Wednesday, October 8, 2003

Do Not Call list will cause unemployment [The Morning Call]

The Morning Call, October 8, 2003
My roommate is not the only one who depends on telemarketing to make a living. In college, I held several phone-based positions. I sold subscriptions to the New Jersey Symphony, collected money from graduates of New York University for the Alumni Fund, and solicited office space and sublets from residents of New York City's Chelsea neighborhood. I took these jobs not because I enjoyed interrupting people's dinners or favorite television shows, or because I got some odd satisfaction from being cursed at and hung up on, but because I could work part-time and not worry about it interfering with my schoolwork. Telemarketing companies recruit college students, offering them lucrative sales-based commission on top of a minimum wage salary. The hours are flexible and can easily be designed to fit a student's class schedule. Without telemarketing, the market for part-time student jobs diminishes drastically. And, contrary to popular belief, not all of America's university students are trust fund babies who survive on allowance checks from mommy and daddy. Some of us worked our way through school.

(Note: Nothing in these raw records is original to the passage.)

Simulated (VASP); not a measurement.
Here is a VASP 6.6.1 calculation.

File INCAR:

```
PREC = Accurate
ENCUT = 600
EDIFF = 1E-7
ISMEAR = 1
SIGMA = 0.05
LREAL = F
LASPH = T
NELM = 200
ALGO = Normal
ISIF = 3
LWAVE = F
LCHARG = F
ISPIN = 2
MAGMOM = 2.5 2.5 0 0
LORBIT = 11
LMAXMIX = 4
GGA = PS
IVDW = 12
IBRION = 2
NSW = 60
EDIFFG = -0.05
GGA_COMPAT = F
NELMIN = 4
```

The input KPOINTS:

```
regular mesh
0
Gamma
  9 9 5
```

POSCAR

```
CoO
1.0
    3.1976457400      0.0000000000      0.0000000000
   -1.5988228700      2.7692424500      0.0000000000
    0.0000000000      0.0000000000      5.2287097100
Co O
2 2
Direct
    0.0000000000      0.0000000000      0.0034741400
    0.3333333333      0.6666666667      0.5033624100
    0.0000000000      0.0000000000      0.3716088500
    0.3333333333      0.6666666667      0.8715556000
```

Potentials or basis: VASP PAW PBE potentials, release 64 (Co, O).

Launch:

The implications of the Do Not Call list are larger than they seem. Since she graduated from college, my roommate has made her living selling knives. Much of her job depends on a list of phone numbers obtained from customers, recommendations of people who may also be interested in purchasing a set of knives. She spends at least two hours on the phone every night cold-calling potential customers and contacting former ones. She hopes to make enough money to pay for graduate school. Up until now, she has been incredibly successful, ranked highly in the nation for sales.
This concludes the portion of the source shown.